Commentary: Forgiving Student Loans Fails Econ 101

by Daniel J. Smith

 

If Joe Biden sticks to his campaign promises, student loan forgiveness will be part of his plan as president to combat our shutdown in economic activity. Forgiving student loans would be ill-advised during normal times. It is downright irresponsible pandering during our current situation. 

Forgiving student loans fails the basic test of elementary economics. It would primarily benefit the wealthy and be ineffective at stimulating the economy. 

This isn’t just the musings of a pro-capitalism zealot (guilty as charged, I happen to be in favor of the human well-being, life expectancy, and life satisfaction that come with economic freedom, especially for minorities and the poor). There is a wide consensus on this issue among experts. Let’s break it down into simple terms for politicians seeking a crash course in macroeconomics.

Only a third of Americans hold a college degree. And they tend to be the wealthiest Americans. Once they graduate with their degrees they can expect to earn $1 million more than Americans with just a high school diploma over the course of their careers. Furthermore, it is well-established that the wealthiest college graduates hold the vast majority of student loans. A full 56 percent of student loan debt is held by Americans with graduate degrees. Furthermore, twenty percent of student loan debt is held by those with doctorate or professional degrees, who enjoy median earnings of $106,000. Thus, student loan forgiveness is what economists call a “regressive” policy – it disproportionately benefits the wealthy. It is also unfair to those who exhibited the financial discipline to pay back the loans they agreed to. 
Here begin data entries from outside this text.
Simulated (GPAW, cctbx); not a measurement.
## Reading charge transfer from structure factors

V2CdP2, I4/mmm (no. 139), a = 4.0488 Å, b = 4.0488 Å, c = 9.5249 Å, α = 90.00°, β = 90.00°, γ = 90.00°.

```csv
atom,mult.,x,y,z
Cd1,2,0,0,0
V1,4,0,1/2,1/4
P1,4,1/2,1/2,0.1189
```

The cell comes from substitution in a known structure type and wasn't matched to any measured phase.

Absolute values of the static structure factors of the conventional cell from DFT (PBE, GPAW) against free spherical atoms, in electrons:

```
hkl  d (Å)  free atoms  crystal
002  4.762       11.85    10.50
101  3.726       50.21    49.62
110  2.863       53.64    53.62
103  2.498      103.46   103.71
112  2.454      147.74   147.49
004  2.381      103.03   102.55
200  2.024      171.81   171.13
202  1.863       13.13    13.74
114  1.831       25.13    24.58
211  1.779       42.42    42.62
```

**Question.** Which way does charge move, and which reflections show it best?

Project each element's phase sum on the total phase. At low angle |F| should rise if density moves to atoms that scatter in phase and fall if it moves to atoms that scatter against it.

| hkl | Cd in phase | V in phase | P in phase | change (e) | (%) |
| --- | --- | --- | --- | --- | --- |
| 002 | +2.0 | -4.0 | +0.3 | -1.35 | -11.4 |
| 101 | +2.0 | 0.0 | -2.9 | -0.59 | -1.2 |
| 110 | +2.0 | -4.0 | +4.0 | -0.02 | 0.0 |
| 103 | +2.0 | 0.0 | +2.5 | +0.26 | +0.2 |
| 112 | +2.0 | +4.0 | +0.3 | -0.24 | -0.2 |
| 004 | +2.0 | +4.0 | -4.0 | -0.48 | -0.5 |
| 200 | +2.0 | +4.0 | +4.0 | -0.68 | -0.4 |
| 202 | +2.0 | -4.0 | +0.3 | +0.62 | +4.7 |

Certainly, there are students with unmarketable degrees out there struggling to make student loan payments. This is not the right policy to address that problem. Universities can, and should, do a better job of advising students about career prospects and actively shutter programs where graduates fail to obtain gainful employment. If we bail out these students, however, we will only encourage more poor decision-making in degree selection as students come to expect these bailouts every time there is a downturn.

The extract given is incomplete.